04/18/2016 05:56 EDT | Updated 04/19/2017 05:12 EDT

It's Time To 'Un-Park' Those Last Minute RRSP Contributions

A glass jar resting on its side with Canadian banknotes and change inside.
TonyIaniro via Getty Images
A glass jar resting on its side with Canadian banknotes and change inside.

There's nothing quite like the satisfaction that comes with scoring a prime parking spot. Except when that spot is inside your Registered Retirement Savings Plan (RRSP) and your "car" is a last-minute contribution.

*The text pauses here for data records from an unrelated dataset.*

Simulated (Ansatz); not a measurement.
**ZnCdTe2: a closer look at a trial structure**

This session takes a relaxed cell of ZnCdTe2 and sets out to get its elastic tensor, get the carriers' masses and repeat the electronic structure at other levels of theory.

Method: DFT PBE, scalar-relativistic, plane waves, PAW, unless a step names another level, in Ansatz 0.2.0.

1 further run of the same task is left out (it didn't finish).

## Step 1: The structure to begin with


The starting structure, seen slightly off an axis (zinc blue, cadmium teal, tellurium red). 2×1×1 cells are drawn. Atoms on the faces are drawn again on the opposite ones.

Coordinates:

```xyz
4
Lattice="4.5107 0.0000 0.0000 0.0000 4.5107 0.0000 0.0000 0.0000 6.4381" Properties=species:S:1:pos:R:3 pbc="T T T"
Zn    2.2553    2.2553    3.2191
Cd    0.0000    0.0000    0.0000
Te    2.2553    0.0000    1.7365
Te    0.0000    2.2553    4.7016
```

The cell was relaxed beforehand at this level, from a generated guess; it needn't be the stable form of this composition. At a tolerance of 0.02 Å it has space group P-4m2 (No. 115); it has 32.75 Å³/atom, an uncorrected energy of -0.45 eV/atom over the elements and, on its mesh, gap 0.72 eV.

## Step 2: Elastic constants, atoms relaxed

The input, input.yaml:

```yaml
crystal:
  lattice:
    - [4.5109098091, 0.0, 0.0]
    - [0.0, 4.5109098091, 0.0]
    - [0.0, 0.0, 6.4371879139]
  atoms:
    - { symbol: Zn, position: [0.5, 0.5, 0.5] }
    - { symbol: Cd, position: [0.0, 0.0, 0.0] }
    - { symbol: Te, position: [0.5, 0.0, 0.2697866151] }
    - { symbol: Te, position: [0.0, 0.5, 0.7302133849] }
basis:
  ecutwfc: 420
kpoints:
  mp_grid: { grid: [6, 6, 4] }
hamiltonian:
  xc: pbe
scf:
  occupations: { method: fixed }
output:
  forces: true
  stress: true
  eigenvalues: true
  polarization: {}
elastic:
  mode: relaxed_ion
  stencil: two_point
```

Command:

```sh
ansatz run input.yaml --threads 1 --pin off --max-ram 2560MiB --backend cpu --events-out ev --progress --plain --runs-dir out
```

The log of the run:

It may be stashed in a money market fund or in a savings account that you intended to be temporary while you figured out a better long-term plan. Too often, investors forget to "un-park" their contributions. While holding cash and cash equivalents can be useful for short-term savings goals, their relatively low returns combined with the effects of inflation can add up to trouble.

Sound familiar? Now is a great time to re-visit your portfolio. Investing too conservatively could impact your ability to reach your long-term goals. In fact, you could actually be losing money once you factor in inflation, especially in today's low interest rate environment.

Growth-oriented investments such as equities can help counter the effects of inflation. Portfolios that include diversified mix of investments, including equities, have the potential to provide higher long-term returns than cash investments. Here are a few tips to keep in mind:

Review your RRSP portfolio regularly.

Have a look at what you're invested in and how it relates to your overall financial goals. It's important to review your plan periodically to capture any changes in life circumstances. A marriage, divorce, new baby, career change or serious illness can dramatically affect your financial plan. Even if you don't experience a major life event, your strategy will change gradually over time.

Explore a "managed" solution.

A managed solution picks a mix of investments based on your age, risk tolerance and investment objectives. One option for your RRSP contributions could be a mutual fund or asset allocation solution that is actively managed and meets your risk tolerance. This way, you don't have to decide what asset class to invest in -- such as Canadian equities, U.S. equities or bonds -- every time you make a contribution.

Consider your opportunity cost.

I've worked with a client who was so afraid of investing that she left most of her money -- reaching a significant portion of her investible assets -- sitting in a savings account. Once I showed projections and put a dollar figure to what that cash could have returned had it been appropriately invested and demonstrated how her current strategy was affecting her long term retirement goals, the client was on board and ready to invest.

This is hardly unique -- the 2015 Investor Sentiment Report by Sun Life Global Investments revealed Canadians were holding around 25 per cent of their portfolio in cash. Review your cash holdings and consider if your money could be working harder for you.

Take a holistic view.

It's critical that decisions are not made in isolation. Consider the broader view -- what are your overall family goals? Are your assets, including RRSPs, non-registered investments and TFSAs, invested in a way that will help you reach them? A financial advisor can help you come up with a plan that fits your circumstances.

This article is provided for general informational purposes only and should not be considered specific financial advice. For advice specific to your circumstances, please speak to the appropriate tax, investment or insurance adviser.